Write a program to solve this crucial task.
Input
The input starts with a line containing a single integer t <= 20, the
number of test cases. t test cases follow.
The next lines consist of large positive integers of up to 150 decimal
digits. Each number is on its own separate line of the input file. The
input file may contain empty lines. Numbers can be preceded or
followed by whitespaces but no line exceeds 255 characters.
Output
For each number in the input file your program should output a line
consisting of two values separated by single space. The second value
is the cube root of the given number, truncated (not rounded!) after
the 10th decimal place. First value is a checksum of all printed
digits of the cube root, calculated as the sum of the printed digits
modulo 10.
Example
Input:
5
1
8
1000
2 33076161
Output:
1 1.0000000000
2 2.0000000000
1 10.0000000000
0 1.2599210498
6 321.0000000000
Here is my solution:
from math import pow
def foo(num):
num_cube_root = pow(num, 1.0 / 3)
# First round upto 11 decimal places
num_cube_root = "%.11f" % (num_cube_root)
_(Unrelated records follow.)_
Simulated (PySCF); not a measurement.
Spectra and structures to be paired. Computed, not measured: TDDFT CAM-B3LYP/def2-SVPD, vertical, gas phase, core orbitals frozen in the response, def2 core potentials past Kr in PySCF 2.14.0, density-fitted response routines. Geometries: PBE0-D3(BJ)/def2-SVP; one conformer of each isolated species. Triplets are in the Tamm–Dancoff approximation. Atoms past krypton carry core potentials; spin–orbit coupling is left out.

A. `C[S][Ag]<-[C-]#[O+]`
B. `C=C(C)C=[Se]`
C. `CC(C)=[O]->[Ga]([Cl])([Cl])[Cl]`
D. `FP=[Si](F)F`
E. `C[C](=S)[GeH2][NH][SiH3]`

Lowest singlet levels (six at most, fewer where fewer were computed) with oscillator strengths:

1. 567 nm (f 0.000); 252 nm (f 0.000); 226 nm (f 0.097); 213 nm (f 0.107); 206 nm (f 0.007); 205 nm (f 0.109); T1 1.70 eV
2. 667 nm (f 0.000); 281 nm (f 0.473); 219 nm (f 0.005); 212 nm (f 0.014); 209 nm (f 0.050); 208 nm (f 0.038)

# Then remove the last decimal digit
# to achieve a truncation of 10 decimal places
num_cube_root = str(num_cube_root)[0:-1]
num_cube_root_sum = 0
for digit in num_cube_root:
if digit != '.':
num_cube_root_sum += int(digit)
num_cube_root_sum %= 10
return (num_cube_root_sum, num_cube_root)
def main():
# Number of test cases
t = int(input())
while t:
t -= 1
num = input().strip()
# If line empty, ignore
if not num:
t += 1
continue
num = int(num)
ans = foo(num)
print(str(ans[0]) + " " + ans[1])
if __name__ == '__main__':
main()
It is working perfectly for the sample cases: Live demo.
Can anyone tell what is the problem with this solution?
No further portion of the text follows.